The European Union’s energy commissioner said Wednesday he is preparing new legislation aimed to sharpen safety rules for oil rigs and increase oil companies’ liability.
“We want to prevent such an accident ... from ever happening in Europe,” Guenther Oettinger noted in remarks coming one year after the catastrophic explosion of a Gulf of Mexico platform.
BP Plc’s leased Deepwater Horizon drilling rig exploded on April 20, 2010, killing 11 workers. The wellhead safety valve failed to contain the disaster, and crude oil gushed for three months into the Gulf of Mexico and fragile coastline just 80 kilometres away.
It eventually became the worst oil disaster in US history.
Oettinger said he intends to bring forward his proposal, nicknamed “Lex Offshore,” in July. It would have to be approved by EU member states and the European Parliament to enter into law.
Some 900 offshore oil rigs are currently in European waters.

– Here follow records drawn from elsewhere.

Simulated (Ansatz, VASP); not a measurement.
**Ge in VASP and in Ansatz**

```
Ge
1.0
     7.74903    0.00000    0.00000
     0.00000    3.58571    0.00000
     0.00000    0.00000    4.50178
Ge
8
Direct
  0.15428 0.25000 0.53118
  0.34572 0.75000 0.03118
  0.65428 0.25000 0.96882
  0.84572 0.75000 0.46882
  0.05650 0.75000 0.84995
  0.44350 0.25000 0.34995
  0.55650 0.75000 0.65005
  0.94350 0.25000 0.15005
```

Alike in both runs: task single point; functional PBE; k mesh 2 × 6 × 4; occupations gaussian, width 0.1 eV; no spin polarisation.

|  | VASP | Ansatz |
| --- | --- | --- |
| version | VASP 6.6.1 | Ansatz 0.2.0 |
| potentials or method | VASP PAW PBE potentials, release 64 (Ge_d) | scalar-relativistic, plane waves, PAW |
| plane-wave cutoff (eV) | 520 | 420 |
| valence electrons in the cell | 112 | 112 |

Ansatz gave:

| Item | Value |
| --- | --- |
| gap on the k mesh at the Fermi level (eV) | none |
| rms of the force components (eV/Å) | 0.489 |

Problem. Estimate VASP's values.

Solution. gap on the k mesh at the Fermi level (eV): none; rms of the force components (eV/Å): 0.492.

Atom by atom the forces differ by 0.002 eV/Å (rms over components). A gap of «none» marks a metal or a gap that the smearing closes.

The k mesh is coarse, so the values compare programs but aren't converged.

Oettinger’s proposal seeks to implement stricter safety rules and authorization procedures.
Oil companies would also face greater liability. Under current regulations, they have to pay damages for accidents that occur close to shore — no more than 12 miles out at sea.
Oettinger wants to expand that zone to 200 miles, so that all oil rigs in European waters would be covered, his spokeswoman said. Their operators would then have to pay for water, fauna and flora cleanups in the wake of spills.
The European Commission also wants to make sure that oil rig operators have sufficient liability capital, use equipment that meets the highest safety standards and report all incidents on the platforms for inclusion in a new European database.
It will additionally seek to have its regulations also apply to mobile offshore rigs, in addition to stationary facilities.
Calls for a European deep-sea drilling ban, however, go unanswered in the new proposal, with the decision left to individual member states. Britain had led the opposition to such a measure.
However, no EU country has approved deep-sea drilling projects since the Deepwater Horizon catastrophe, according to the commission.